Technical data

Table Of Contents
FBs for Cyclical Access to User Data according to the PNO
System Software for S7-300/400 System and Standard Functions - Volume 1/2
18-4
A5E00709327-01
18.4 Read a Part of the Inputs of a DP Standard
Slave/PROFINET IO Device with FB 22 "GETIO_PART"
Description
With the FB 22 "GETIO_PART" you consistently read a part of the process image
area belonging to a DP standard slave/PROFINET IO device. In doing so, FB 22
calls the SFC 81 "UBLKMOV".
Note
You must assign a process image partition for inputs to the OB in which FB 22
"GETIO_PART" is called. Furthermore, before calling FB 22 you must add the
associated DP standard slave or the associated PROFINET IO device to this
process image partition for inputs. If your CPU does not recognize any process
image partitions or you want to call FB 22 in OB 1, you must add the associated
DP standard slave or the associated PROFINET IO device to this process image
partition for inputs before calling FB 22.
You use the OFFSET and LEN parameters to specify the portion of the process
image area to be read for the components addressed by means of their ID.
If there was no error during the data transmission, ERROR receives the value
FALSE, and the data that have been read are entered in the target area indicated
by INPUTS.
If there was an error during the data transmission, ERROR receives the value
TRUE, and STATUS receives the SFC 81 error information "UBLKMOV".

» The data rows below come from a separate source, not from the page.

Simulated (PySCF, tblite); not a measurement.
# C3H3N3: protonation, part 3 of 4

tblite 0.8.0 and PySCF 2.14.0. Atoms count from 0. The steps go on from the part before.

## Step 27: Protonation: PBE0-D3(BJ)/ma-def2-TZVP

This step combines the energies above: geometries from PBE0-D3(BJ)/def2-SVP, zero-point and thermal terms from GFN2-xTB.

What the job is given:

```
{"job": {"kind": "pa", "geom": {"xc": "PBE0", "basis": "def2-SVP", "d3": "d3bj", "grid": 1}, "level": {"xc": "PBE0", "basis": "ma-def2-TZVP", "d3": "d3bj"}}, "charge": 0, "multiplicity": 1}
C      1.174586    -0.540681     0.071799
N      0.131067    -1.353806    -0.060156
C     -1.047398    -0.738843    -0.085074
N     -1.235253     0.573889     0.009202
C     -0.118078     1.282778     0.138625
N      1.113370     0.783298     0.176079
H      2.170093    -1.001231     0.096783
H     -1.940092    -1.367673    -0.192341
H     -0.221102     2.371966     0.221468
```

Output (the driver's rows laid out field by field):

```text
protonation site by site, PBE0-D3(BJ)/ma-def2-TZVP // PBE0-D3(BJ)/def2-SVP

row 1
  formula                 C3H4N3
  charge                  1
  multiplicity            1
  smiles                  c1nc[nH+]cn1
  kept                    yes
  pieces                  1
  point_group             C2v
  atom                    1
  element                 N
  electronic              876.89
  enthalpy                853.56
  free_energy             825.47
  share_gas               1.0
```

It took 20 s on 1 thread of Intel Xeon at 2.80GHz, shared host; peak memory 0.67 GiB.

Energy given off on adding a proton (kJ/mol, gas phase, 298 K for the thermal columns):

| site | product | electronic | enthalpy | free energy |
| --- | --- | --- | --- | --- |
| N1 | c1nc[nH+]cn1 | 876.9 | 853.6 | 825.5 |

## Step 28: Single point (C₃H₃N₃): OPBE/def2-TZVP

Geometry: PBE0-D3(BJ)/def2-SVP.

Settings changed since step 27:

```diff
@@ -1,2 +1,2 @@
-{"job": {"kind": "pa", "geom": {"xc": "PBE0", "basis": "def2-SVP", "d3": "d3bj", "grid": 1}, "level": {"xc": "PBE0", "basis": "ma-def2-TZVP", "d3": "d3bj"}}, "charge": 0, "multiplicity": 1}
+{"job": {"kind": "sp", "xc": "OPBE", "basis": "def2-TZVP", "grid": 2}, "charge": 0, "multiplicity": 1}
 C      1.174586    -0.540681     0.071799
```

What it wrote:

If the target area (INPUTS parameter) is smaller than LEN, then as many bytes as
INPUTS can accept are transferred. ERROR receives the value FALSE. If the
target area is greater than LEN, then the first LEN bytes in the target area are
written. ERROR receives the value FALSE.
Note
The FB 22 "GETIO_PART" does not check the process image for inputs for
delimiters between data belonging to different PROFIBUS DP or PROFINET IO
components. Because of this, you yourself must make sure that the process image
area specified by means of OFFSET and LEN belongs to one component. Reading
of data for more than one component cannot be guaranteed for future systems and
compromises the transferability to systems from other manufacturers.